These are the key concepts you need to understand to accurately answer the question.

Confidence Interval

A confidence interval is a statistical tool used to estimate the range in which a population parameter lies, based on sample data.
In the case of the employment study mentioned, the confidence interval for the difference in weekly working hours between men and women is given as (4.477, 6.583).
This means we are 95% confident that the true difference in average hours worked per week between men and women falls within this range.
What makes confidence intervals useful? Let's consider these points:

• **Confidence Level**: The percentage (95% in this case) indicates the probability that the interval contains the true parameter value.
• **Interval Bounds**: The interval not including zero suggests that men and women have different average working hours.
• **Sample Data Influence**: Larger sample sizes typically result in narrower confidence intervals, providing more precise estimates.

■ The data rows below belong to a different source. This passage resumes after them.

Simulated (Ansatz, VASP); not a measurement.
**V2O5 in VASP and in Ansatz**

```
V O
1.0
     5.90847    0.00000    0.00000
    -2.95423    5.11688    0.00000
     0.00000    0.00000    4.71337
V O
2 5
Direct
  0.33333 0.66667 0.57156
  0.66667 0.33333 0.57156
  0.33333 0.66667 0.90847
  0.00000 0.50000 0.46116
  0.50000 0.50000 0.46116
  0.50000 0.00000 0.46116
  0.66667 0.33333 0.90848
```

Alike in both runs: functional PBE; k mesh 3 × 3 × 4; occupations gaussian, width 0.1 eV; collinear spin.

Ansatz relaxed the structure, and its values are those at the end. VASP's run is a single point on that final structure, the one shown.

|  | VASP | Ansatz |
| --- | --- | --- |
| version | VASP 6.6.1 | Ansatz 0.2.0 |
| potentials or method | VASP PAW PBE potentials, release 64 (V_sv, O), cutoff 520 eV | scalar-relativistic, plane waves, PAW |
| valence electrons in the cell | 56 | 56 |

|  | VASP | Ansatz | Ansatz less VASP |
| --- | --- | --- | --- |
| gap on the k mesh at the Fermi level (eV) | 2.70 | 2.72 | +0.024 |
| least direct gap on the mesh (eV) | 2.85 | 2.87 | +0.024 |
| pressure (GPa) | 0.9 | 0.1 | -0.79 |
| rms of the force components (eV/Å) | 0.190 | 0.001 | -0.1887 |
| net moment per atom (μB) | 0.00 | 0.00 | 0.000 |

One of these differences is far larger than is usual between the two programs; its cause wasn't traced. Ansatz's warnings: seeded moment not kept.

Confidence intervals provide valuable context, indicating not only the estimate of the difference but also the certainty of the estimate based on the data collected.
Explaining the failure to include zero in this interval, we can infer that there is a significant statistical difference in employment hours between these genders.

Normal Distribution

The normal distribution, commonly referred to as the "bell curve," is a continuous probability distribution that is symmetrical about the mean. It's foundational to many statistical tools and assumes that data are distributed in a pattern where most observations cluster around the mean.
In employment statistics, assuming a normal distribution allows us to make valid inferences about population means from sample data using the Central Limit Theorem.
The theorem states that with a large enough sample size, the distribution of the sample mean will approximate normality, even if the underlying distribution isn't normal. Key considerations include:

• **Large Sample Sizes**: The sample sizes for both men (496) and women (476) are sufficiently large (greater than 30) to rely on the Central Limit Theorem.
• **Robustness to Deviations**: Even if the employment data aren't perfectly normal, large sample sizes render the t-tests and confidence intervals robust to such deviations.
• **Empirical Validation**: Graphical representations like histograms or normality tests can further assert distribution assumptions.

Normal distribution assumptions are critical because they underpin the validity of many statistical methods employed to compare population parameters.

T-Test

The T-test is a statistical method used to determine whether there is a significant difference between the means of two groups. In the context of employment statistics, the T-test helps compare the average weekly working hours of men and women. Here's why the T-test is important in this study:

• **Hypothesis Testing**: We test whether the difference between men's and women's working hours is zero, which would mean the averages are equal (null hypothesis).
• **T-Value and p-value**: A high T-value (10.30 in this case) and a low p-value (0.000) suggest a significant difference between the two groups.
• **Assumptions**: The T-test assumes that the data is continuous, normally distributed (or approximately so), and that the variances are homogenous or similar between groups.

The results, with a p-value of 0.000, strongly reject the null hypothesis, indicating a significant difference in employment hours. Thus, using the T-test in this context provides a rigorous way to support claims about gender differences in work hours.